I want to show using the Cauchy criterion that if $(f_n)_{n \in \Bbb{N}}$ is uniformly convergent on both $D_1$ and $D_2$, then it must be uniformly convergent on $D_1 \cup D_2$
Here's what I have:
$(f_n)_{n \in \Bbb{N}}$ is uniformly convergent on $D_1$, therefore, $\forall \varepsilon \gt 0, \exists n_0$ such that if $ n,m \ge n_0$ then $\vert f_n(x) - f_m(x) \vert \lt \frac{\varepsilon}2$.
Similarly, $(f_n)_{n \in \Bbb{N}}$ is uniformly convergent on $D_2$, therefore, $\forall \varepsilon \gt 0, \exists k_0$ such that if $ p,q \ge k_0$ then $\vert f_p(x) - f_q(x) \vert \lt \frac{\varepsilon}2$.
Hence letting all $n, m, p, q \ge max\{n_0, k_0\}$:
$$\vert \vert f_n(x)- f_m(x)\vert -\vert f_p(x) - f_q(x)\vert \vert \le \vert f_n(x)- f_m(x)\vert + \vert f_p(x) - f_q(x)\vert \lt \frac{\varepsilon}2 + \frac{\varepsilon}2 = \varepsilon$$
Then it would follow that $$\vert \vert f_n(x)- f_m(x)\vert -\vert f_p(x) - f_q(x)\vert \vert \lt \varepsilon $$
Which I want to think implies that $(f_n)_{n \in \Bbb{n}}$ is convergent on $D_1 \cup D_2$
I don't know if what I did was correct, or if I made a mistake somewhere, so I would appreciate any feedback on my take and some hints on what direction my proof should go assuming it went wrong.

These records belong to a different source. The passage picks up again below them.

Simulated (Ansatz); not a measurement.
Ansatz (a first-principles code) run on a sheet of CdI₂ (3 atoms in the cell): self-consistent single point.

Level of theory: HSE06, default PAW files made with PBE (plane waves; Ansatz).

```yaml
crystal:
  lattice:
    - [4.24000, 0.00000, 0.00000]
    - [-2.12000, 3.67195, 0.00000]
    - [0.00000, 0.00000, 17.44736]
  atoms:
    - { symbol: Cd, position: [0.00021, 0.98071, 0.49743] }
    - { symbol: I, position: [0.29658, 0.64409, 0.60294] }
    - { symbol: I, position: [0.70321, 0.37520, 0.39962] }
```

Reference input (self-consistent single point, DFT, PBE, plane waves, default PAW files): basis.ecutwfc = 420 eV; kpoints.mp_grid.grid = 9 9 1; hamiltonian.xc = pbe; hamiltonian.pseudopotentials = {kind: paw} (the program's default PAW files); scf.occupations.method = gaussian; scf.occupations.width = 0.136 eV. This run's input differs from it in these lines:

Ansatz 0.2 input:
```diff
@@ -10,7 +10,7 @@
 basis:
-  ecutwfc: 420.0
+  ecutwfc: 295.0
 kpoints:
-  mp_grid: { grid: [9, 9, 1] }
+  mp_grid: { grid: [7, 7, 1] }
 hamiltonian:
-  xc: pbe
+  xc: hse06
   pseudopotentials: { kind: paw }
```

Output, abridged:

Let $N=\max \{n_0,k_0\}$, take any $x \in D_1 \cup D_2$ then we will have $|f_{n_1}(x)-f_{n_2}(x)|< \frac{\epsilon}{2}$ for all $n_1, n_2 \geq N$, because if $x \in D_1$ then the fact that $f$ is uniformly convergent on $D_1$ is used (the inequality you've written in the 3rd paragraph), similar if $x \in D_2$.